Creating a facility to reprocess spent nuclear fuel would put off for 50 years the need to open a permanent waste repository, the head of Areva SA’s U.S unit said.
A U.S. recycling plant proposed by the company, which may cost $20 billion to $30 billion, would postpone debate over reviving an abandoned facility at Yucca Mountain in Nevada, Jacques Besnainou, chief executive officer of Areva Inc., said today at a breakfast in Washington.
“This would delay the decision on Yucca for 50 years,” Besnainou said.
Areva, based in Paris and the world’s largest supplier of nuclear equipment, already recycles spent nuclear fuel in Europe. The U.S. reprocessing facility, which may be operating by 2025, would create thousands of jobs in the community where it is built, Besnainou said.

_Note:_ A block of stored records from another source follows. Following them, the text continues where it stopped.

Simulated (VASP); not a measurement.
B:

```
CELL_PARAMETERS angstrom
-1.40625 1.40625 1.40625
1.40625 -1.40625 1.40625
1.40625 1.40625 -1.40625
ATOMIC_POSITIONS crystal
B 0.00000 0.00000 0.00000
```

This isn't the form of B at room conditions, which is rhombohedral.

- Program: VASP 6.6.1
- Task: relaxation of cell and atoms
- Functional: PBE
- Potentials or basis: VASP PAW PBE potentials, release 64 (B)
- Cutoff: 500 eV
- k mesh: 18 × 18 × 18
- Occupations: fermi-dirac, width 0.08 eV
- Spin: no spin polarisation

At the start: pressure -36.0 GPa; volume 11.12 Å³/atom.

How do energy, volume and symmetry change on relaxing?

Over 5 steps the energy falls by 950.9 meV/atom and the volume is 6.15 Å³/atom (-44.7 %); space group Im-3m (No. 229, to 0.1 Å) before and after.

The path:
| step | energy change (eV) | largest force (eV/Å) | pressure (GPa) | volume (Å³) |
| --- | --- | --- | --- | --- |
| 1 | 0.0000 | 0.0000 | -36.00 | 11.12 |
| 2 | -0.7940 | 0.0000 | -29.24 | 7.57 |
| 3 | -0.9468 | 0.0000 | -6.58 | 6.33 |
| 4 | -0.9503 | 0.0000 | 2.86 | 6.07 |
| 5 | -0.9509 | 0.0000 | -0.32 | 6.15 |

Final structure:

President Barack Obama in 2009 decided to cancel funding for Yucca Mountain, and named a panel to develop alternatives. The 15-member Blue Ribbon Commission on America’s Nuclear Future has studied storage options and is scheduled to release a draft report July 29.
A commission subcommittee said in May that the panel should urge one or more temporary sites for nuclear waste. Such facilities would store fuel for about 100 years, giving officials time to determine whether to recycle used fuel or move it to a permanent site, according to a subcommittee report.
“An interim storage facility is kicking the can down the road,” Besnainou said.
House Republicans proposed last week allocating $35 million from the 2012 federal budget for Yucca Mountain.